The locally-produced and highly acclaimed film She Has A Name continues to garner awards and recognition several months after its initial release.
She Has A Name has added five Top Indie Film Awards to its growing acclaim. The Alberta-made production was recognized in the global competition with awards in the following categories – Best Feature, Best Actress (Teresa Ting); Best Cinematography, Best Sound and Best Music.
It was also nominated for Best Directors, Best Writing, and Best Editing.
The film, which is about a human trafficking incident in Thailand, also stars an international cast of actors including Will Yun Lee (The Wolverine, Hawaii Five-O), Eugenia Yuan (Crouching Tiger, Hidden Dragon, Sword of Destiny, Memoirs of A Geisha) and Gil Bellows (The Shawshank Redemption, Ally McBeal).
Rounding out the cast in the lead roles are Vancouver-based actor Giovanni Mocibob, New York’s Teresa Ting and Singapore’s Vanessa Toh.
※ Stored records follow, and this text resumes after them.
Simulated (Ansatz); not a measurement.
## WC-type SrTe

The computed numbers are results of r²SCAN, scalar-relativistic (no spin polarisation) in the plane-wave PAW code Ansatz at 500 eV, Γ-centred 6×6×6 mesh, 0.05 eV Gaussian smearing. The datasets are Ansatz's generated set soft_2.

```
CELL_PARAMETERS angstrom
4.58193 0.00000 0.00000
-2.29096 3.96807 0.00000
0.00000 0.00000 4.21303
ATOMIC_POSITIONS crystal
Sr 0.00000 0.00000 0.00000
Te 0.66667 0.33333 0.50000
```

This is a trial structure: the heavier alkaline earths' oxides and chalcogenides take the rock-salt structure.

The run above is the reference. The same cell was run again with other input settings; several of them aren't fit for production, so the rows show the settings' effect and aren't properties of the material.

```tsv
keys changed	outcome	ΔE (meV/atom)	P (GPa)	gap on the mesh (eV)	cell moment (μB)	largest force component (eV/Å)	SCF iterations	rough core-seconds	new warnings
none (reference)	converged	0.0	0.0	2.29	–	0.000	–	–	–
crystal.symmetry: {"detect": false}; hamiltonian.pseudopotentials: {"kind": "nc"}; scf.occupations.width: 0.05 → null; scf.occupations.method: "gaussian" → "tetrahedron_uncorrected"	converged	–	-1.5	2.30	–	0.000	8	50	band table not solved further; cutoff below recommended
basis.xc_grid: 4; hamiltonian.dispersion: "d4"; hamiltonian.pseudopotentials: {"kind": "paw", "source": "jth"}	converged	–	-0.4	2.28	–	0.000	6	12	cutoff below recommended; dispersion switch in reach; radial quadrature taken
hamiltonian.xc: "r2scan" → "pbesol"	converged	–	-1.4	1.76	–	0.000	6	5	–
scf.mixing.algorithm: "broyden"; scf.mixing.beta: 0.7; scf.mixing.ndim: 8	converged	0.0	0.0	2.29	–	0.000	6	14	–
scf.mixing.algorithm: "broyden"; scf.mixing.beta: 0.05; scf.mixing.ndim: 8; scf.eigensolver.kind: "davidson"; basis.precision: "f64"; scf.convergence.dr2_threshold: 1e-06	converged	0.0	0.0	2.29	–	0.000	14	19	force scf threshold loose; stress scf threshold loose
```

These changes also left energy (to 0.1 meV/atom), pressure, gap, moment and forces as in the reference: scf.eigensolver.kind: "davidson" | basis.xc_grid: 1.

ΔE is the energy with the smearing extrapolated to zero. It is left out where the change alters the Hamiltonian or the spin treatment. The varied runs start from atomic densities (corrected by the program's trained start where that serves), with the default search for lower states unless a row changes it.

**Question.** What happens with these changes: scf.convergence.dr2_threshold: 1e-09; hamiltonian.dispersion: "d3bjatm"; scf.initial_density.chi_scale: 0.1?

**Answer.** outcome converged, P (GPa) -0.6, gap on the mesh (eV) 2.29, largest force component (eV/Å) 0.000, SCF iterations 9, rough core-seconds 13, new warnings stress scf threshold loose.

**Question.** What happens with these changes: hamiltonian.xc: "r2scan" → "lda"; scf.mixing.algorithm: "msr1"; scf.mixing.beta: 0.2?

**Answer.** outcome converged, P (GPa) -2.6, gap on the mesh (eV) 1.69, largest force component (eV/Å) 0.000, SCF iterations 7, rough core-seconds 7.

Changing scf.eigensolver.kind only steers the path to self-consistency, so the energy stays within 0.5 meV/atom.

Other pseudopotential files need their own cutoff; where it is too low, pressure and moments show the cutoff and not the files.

The film focuses on an investigation into a shocking human trafficking incident in southeast Asia and explores the layers of corruption that enable the global commercial sex trade to thrive, at the expense of young girls’ and women’s futures.
The story is also based on an incident in Thailand where a storage container transporting more than 100 people ran out of gas and was simply abandoned.
Ultimately about 50 people lost their lives.
That tragedy was a kind of a trigger for the plot. Jason poses as a john to build a case against a brothel trafficking girls into Bangkok. He must win the trust of a young girl forced to work as a prostitute who is known as ‘Number 18’ and convince her to risk her life to testify for the sake of justice.
“It’s rewarding to see the film continue to garner attention,” says Matthew Kooman, who co-directed the film with brother Daniel Kooman from the screenplay by Andrew Kooman. “We’re excited that She Has A Name is being recognized for its performances, in the technical categories and as a story.
As mentioned, She Has A Name was produced in Red Deer, filmed in Thailand and features an international cast and crew.
“We are excited about the continued momentum and that there are audiences around the world that continue to connect with it – filmgoers and critics as well,” explained Andrew.
“I’m always excited for the film to get exposure – it’s exciting to see that the story is resonating with people,” he said.
“There were two reasons why I wrote (the screenplay) – to entertain people with a great film experience, and to bring people to come to terms with the fact that children are trafficked in our world and I wanted to do something about it.
“An award is great, but anytime that a story that I really believe matters gets exposure it’s a big win. I’m just really grateful to the creative team and all the people that helped make it happen and who believed in this – helped to make this film a reality.”
She Has A Name was released in December 2016 in select theatres globally and is currently expanding to exclusive screening engagements across North America.
Andrew also credits a hard-working team that continues to work on getting the film out there.
“Part of it is the commitment of our team to continue to pound the pavement and put the film forward, because we are truly an independent film – we are made in Alberta, made in Canada and it’s also privately funded,” he said.
“We don’t have a big studio behind us so we are really doing our best to put it in front of as many people as we can, and to have as many conversations as we can,” he said. “There’s that effort to ‘unturn’ every stone so that people can know about it. And then it’s also a powerful film that people are responding to – it’s touching people’s hearts.
“There’s also a staying power with the film because it is a story that really resonates with people.”
As to the recognition the film continues to garner, it’s a reminder of how important the cause truly is as well.
“It does re-energize us and it’s a reminder that it’s really a worthy story to continue to fight for,” he said.
“We are passionate about it – independent filmmaking isn’t for the faint of heart; you have to really believe in the project,” he added.
“For any artist who really wants their work out there, you really have to believe in it. I’m constantly thankful as well for the people of Red Deer and Central Alberta who so embraced the story and championed it.”